Frank went to UCLA, where he was inspired by Victor Narro, the project director of the UCLA Labor Center and a longtime advocate for immigrant rights and fair labor. After graduating, Frank worked as a labor, electoral, and community organizer throughout Southern California. “I felt more comfortable organizing in Los Angeles,” he tells me.

After that, he pursued a graduate degree in Latin American studies from the University of Texas at Austin. “I wanted to study and live in the other state that had a big Mexican population,” explains Frank, whose thesis was on the evolution of the map of Texas. “I found a lot of passion studying the Southwest.”

After 10 years away, Frank came back to the community that raised him and feels emboldened working for CAUSE. “I like how the dominoes have fallen — to be able to do what I love to do here in Santa Barbara,” he shares. “To show love is about housing rights, living wage, and environmental justice.”

Frank Rodriguez answers the Proust Questionnaire.

Whom do you most admire?

“Mi ama y apa.” My mom and pops worked super-hard and succeeded as a domestic worker and bartender. I’m humbled to be able to do the work I do because of their sacrifices.

What do you like most about your job?

I get to do what I love back home where I grew up. Organizing among family and those who I can confuse with as a tía or primo back in Mexico or across the U.S. makes me whole.

What do you consider your greatest achievement?

My 2004 Soccer Defensive MVP of the Tri-Valley League at Bishop Garcia Diego High School, my 2009 Humanitarian of the Year award from UCLA, and my master's in Latin American studies from UT Austin in 2014. The list is a great reflection of my passions in each phase of my life.

What is your idea of perfect happiness?

Skating or biking around town and listening to R&B or NPR.

What is your greatest fear?

At the moment, the Dodgers losing the World Series, or Lonzo Ball becoming a failure with the Lakers. More seriously, losing family members and not being able to continue sharing good times with them.

What is your greatest extravagance?

Traveling! I am always willing to splurge to have a good time visiting family in Mexico or across the U.S. Those are some of the best times that I get to relax and reflect.

What is your current state of mind?

As an emcee, I go by MammalsBabble, and currently, “I express myself mentally, because physical reality dictates my understanding, so I be planning, academically and socially, so that my state of mind is always focused on my community.”

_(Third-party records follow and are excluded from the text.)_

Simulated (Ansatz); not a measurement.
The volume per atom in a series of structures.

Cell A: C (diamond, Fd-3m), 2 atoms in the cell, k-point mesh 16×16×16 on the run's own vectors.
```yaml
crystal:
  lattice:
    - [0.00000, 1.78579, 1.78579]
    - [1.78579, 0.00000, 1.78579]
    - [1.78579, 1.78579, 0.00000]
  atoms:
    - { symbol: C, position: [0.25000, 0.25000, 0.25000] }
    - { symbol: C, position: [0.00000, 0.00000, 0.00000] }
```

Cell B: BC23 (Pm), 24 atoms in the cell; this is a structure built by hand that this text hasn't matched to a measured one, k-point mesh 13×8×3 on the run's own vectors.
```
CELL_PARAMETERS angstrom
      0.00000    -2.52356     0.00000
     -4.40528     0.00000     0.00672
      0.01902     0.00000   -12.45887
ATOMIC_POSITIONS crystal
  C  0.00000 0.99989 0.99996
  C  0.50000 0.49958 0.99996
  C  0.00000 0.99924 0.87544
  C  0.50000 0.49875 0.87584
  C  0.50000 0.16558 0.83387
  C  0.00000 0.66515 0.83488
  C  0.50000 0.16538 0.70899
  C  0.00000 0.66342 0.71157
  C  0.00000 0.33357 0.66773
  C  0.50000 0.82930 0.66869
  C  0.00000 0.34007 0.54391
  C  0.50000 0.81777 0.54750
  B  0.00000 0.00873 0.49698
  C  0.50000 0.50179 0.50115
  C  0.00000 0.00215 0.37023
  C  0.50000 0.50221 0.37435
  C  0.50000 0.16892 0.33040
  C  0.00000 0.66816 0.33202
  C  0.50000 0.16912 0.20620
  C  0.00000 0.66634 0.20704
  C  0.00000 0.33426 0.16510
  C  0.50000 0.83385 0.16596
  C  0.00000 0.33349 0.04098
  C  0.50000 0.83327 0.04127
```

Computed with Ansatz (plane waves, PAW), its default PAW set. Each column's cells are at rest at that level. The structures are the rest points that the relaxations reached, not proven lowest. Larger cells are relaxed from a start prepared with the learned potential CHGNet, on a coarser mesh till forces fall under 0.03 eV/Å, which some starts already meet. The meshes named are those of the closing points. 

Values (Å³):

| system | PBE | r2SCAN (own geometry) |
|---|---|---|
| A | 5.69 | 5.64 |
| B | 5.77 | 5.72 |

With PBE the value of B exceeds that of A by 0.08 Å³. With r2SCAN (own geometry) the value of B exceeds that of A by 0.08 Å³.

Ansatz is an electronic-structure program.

What is the quality you most like in people?

This is corny, but as a jokester, I have to say a mature jokester.

What is the quality you most dislike in people?

This is not corny, so as a jokester, I have to say an immature jokester. Especially those still leaning on racist, homophobic, or misogynistic rhetoric, a process I am still learning how to grow through as well.

What do you most value in friends?

I value the ability to reconnect on the same thread at any point of life, especially on a late-night Instagram thread or random get-together. And I appreciate the jokes, lots of jokes.

What is your most marked characteristic?

I have to say being a big silly human. I work on issues I consider very important and serious, and thus approach my work that way. But I like to lighten the mood and be who I am at all times.

Which words or phrases do you most overuse?

What up homie? ¿Que pasa raza? Hola humans!

Which talent would you most like to have?

Sinking a perfect three each time I play basketball in real life or on NBA 2K.

If you could change one thing about yourself, what would it be?

Not playing too much NBA 2K, but not not playing. Taking time to rest and reflect is always important, and I can always focus more on that. One of my best investments is being able to go shoot some shots at the YMCA.

Where would you most like to live?

Santa Barbara will always be home base, the Southwest and Mexico my idea of my nation state, and the rest of the world a playground to visit and learn from with respect.

What is your most treasured possession?

Used to be a 1971 Ford Sport Custom with a 351 Windsor engine, three on the tree. It was my perfect truck to drive around town during high school. But now it has to be a signed jersey by the 1997 Chivas Rayadas de Guadalajara Mexican championship soccer team.

Who makes you laugh the most?

My homies from high school: Frank Velazquez, Mike Duran, and Carlos Clark. Because there was another Frank in the crew, I got the nickname Chema in high school, a name that stuck and helps me remember which friends I have known for a while around town.

What is your motto?

Cumbia is life.

Which historical figure do you most identify with?

Since I moved back home, I have approached history through the work of Carey McWilliams (Southern California, 1946) and Mike Davis (City of Quartz, 1990). They provide what I consider the best historical context to analyze the history of the region I grew up in.

On what occasion do you lie?

When I am late. Hard to admit if it is actually because I was too lazy to wake up early.